It has been some time since there was any meaningful link between the real struggles faced by the working class majority of students and the debates that took place at the annual conference of what is, officially, their union – the NUS. This year that disconnection will be as acute as ever, and (more significantly) we may see the end of the potential to ever reconcile it.
If the new constitution that will be voted on at this year’s conference – the result of a profoundly undemocratic “Governance Review” – is ratified, NUS will essentially be voting to abolish itself. Conference will be abolished, the National Executive Committee broken up, and the very limited channels that currently exist by which an ordinary student might intervene in the life of their national union all but concreted over. NUS conference 2008 may be the last in history.
This is not a sudden development; it is the logical endpoint of decades of savage attacks on NUS democracy that have gone hand-in-hand with a largely successful policy offensive by the union’s Blairite leadership against the semi-radical paper policies it was forced to adopt by activist pressure at conference. Unless the left can win in Blackpool, British students will from 2008 be faced with a “union” that has no conference, no real democracy and policy against free education.
For the sixteen year-old FE student working part-time in McDonalds or Starbucks, for the refugee student facing ESOL cutbacks, for the university students seeing their courses cuts and their departments closed to make room for vocational courses geared towards churning out workplace-fodder and for all the other working class students who make up the bulk of NUS’s membership, these changes will be disastrous. But the bigger tragedy is that these students, the people who will potentially be hit hardest by the lack of a representative organisation capable of helping them fight for their interests, probably do not know these changes are taking place.
They probably do not know that NUS conference is taking place. They may not know that the NUS exists at all as anything more than a logo on the back of a discount card.

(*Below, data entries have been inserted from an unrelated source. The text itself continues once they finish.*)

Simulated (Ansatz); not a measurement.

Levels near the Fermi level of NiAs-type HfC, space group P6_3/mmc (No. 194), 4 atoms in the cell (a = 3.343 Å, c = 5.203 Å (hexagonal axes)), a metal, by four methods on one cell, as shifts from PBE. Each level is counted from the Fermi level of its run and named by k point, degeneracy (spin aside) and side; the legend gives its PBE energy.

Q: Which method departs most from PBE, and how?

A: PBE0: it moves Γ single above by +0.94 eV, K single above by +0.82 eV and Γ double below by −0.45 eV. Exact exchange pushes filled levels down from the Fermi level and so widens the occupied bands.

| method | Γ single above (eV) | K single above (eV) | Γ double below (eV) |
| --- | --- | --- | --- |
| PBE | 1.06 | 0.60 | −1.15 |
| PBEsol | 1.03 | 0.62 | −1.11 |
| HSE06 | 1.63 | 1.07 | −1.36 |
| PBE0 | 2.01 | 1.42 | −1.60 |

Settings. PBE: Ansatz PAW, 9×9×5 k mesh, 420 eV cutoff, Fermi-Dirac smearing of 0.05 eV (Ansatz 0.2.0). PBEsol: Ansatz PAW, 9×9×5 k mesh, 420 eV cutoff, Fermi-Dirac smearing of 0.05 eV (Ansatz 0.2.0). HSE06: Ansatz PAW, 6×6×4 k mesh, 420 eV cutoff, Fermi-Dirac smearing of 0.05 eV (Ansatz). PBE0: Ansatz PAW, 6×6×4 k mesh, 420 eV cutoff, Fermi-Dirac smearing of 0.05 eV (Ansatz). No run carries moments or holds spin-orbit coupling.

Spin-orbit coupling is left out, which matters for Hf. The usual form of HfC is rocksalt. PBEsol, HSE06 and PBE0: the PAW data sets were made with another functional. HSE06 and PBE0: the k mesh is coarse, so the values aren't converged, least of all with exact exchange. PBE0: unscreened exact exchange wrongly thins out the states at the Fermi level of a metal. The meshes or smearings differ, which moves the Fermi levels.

The worst effect of the right-wing assault on NUS democracy and policy is not that it has become progressively harder for revolutionary socialists to get policy passed or for members of Trotskyist groups to get elected to NUS committees. The worst effect has been to widen almost beyond repair the enormous rift between NUS (and its structures and campaigns) and any significant proportion of its membership and their struggles.
AWL members will intervene in this year’s NUS conference, alongside others in the Education Not for Sale network, to attempt to defeat the new constitution. If we fail, then any prospect to close that rift may be lost for a long time.